The Fish & Wildlife Service has just announced that the sage grouse is a candidate for listing as an endangered species, but its listing will be precluded because its habitat overlaps with oil, gas, and wind development across the West.
As Representative Jason Chaffetz (R-UT-03) states, classily:
The only good place for a sage grouse to be listed is on the menu of a French bistro.
The sage grouse, also known as sagehen, is well known for its courtship rituals. Male birds strut, flex, preen, puff up their pecs, and grunt like Muscle Beach bodybuilders.
The sage grouse lives in cowboy country --- the sagebrush, plains, and high deserts across the West, from California's Owens Valley to the Dakotas. One bird needs a lot of territory -- it's sensitive to any activity within four miles of its nesting grounds. And its territory has been covered by an intricate spiderweb of humans and their accoutrements: roads, pipelines, cattle, sheep, prairie fires, invasive plants such as cheatgrass, oil derricks, and (mostly proposed) wind turbines. The grouse is considered a keystone species, meaning that its health indicates the health of an entire landscape. It's almost no surprise that its numbers have dropped from 16 million to a few hundred thousand.
The bird is no stranger to litigation. The Bush administration refused to list the bird following a petition. The Western Watersheds Project won a lawsuit in which the judge held (this is a shocker!) that a senior political appointee illegally tampered with the scientific determination whether to list the species. The Bush administration then decided to run out the clock engage in further studies until Obama took office. The listing has been described as a litmus test for conservation in the Obama administration.

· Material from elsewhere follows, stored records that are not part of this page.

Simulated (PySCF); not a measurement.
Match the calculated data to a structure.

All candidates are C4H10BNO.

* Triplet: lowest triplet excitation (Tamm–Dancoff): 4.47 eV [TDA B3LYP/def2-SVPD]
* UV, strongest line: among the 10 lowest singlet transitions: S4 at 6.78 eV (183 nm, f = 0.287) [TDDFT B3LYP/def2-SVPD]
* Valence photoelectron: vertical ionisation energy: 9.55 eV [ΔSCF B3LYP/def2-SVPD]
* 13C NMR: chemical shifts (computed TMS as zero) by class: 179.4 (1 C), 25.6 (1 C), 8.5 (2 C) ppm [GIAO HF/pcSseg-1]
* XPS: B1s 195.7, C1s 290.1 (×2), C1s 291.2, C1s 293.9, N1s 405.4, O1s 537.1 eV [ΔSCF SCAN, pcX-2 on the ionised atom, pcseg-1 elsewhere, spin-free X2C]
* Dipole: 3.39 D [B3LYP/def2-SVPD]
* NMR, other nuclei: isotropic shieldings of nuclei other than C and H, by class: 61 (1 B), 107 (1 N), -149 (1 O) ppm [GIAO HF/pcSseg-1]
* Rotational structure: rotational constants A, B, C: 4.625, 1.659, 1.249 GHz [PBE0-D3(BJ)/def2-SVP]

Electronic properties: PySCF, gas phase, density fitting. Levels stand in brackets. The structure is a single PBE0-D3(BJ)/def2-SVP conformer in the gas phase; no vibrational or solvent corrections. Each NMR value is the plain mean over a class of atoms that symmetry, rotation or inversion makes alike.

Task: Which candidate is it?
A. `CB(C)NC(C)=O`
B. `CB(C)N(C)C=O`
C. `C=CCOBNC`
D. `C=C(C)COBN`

Today, the Obama administration announced a compromise in which the bird is listed as "warranted, but precluded" by higher priorities:
The Interior Department says it won't list sage grouse as endangered or threatened but will classify the bird among species that are candidates for federal protection.
The finding is good news for the wind energy and oil and gas industries, which will still face scrutiny in grouse habitat but will have more leeway than if the bird were listed.
As the New York Times editorialized earlier this week, the "warranted-but-precluded" status holds out the promise, or threat, of more stringent regulations, and requires good faith efforts from affected state governments and the Bureau of Land Management.
The Fish & Wildlife Service press release spins it as "expanding common sense efforts" to preserve its habitat, hoping for voluntary conservation by private landowners "while ensuring that energy production, recreational access and other uses of federal lands continue as appropriate."
In other words, the sage grouse is likely to join the pika.